These trends in tobacco use among youth were analyzed from data from the 2000-2009 National Youth Tobacco Survey (NYTS) which collects information on tobacco use and related behaviors and attitudes from middle school and high school students. The NYTS includes measures on prevalence of youth tobacco use, smoking cessation, tobacco-related knowledge and attitudes, access to tobacco, media and advertising, and secondhand smoke exposure and has been conducted approximately every 2 years since 2000.

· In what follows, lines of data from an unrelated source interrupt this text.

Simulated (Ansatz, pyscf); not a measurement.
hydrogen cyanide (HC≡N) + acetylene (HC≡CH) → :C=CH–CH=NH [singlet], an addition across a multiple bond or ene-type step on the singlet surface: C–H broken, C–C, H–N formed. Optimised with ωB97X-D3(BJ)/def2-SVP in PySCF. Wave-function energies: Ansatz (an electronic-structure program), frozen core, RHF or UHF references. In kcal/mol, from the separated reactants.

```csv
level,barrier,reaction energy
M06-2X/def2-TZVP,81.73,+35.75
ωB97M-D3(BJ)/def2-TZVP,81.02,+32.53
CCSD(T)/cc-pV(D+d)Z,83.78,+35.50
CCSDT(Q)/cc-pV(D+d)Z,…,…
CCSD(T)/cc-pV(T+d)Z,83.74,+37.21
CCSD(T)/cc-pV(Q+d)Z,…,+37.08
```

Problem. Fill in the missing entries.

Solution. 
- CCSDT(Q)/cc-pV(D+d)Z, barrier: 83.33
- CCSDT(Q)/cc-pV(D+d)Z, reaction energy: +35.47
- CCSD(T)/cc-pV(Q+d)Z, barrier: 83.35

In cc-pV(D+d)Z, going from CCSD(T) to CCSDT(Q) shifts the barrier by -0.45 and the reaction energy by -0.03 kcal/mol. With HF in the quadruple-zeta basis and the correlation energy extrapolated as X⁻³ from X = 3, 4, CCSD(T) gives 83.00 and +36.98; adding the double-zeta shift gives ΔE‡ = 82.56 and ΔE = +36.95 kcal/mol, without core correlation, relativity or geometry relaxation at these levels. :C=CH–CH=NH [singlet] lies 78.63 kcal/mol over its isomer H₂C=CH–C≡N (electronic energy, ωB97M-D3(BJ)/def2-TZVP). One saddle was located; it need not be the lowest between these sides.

Although tobacco use decreased over the past ten years for these groups, progress was stalled between 2006 and 2009, with no change in prevalence. This indicates that the current rate of decline in tobacco use is relatively slow and more needs to be done to combat youth smoking. The new restrictions on tobacco product sales and marketing under the Family Smoking Prevention and Tobacco Control Act are certainly great strides for tobacco control, but it is clear that we have a ways to go to substantially reduce youth smoking rates.
Partnership for Prevention recommends that youth tobacco prevention and control programs be fully funded to see a major reduction in the prevalence of youth smoking. Specifically, we should focus our efforts on 1) a nationwide public education campaign modeled on the highly successful Truth® campaign that dissuades thousands of young people from initiating tobacco use and encourages smoking cessation and 2) support for existing state and community-based tobacco control programs that reach people where they live, work, play and worship.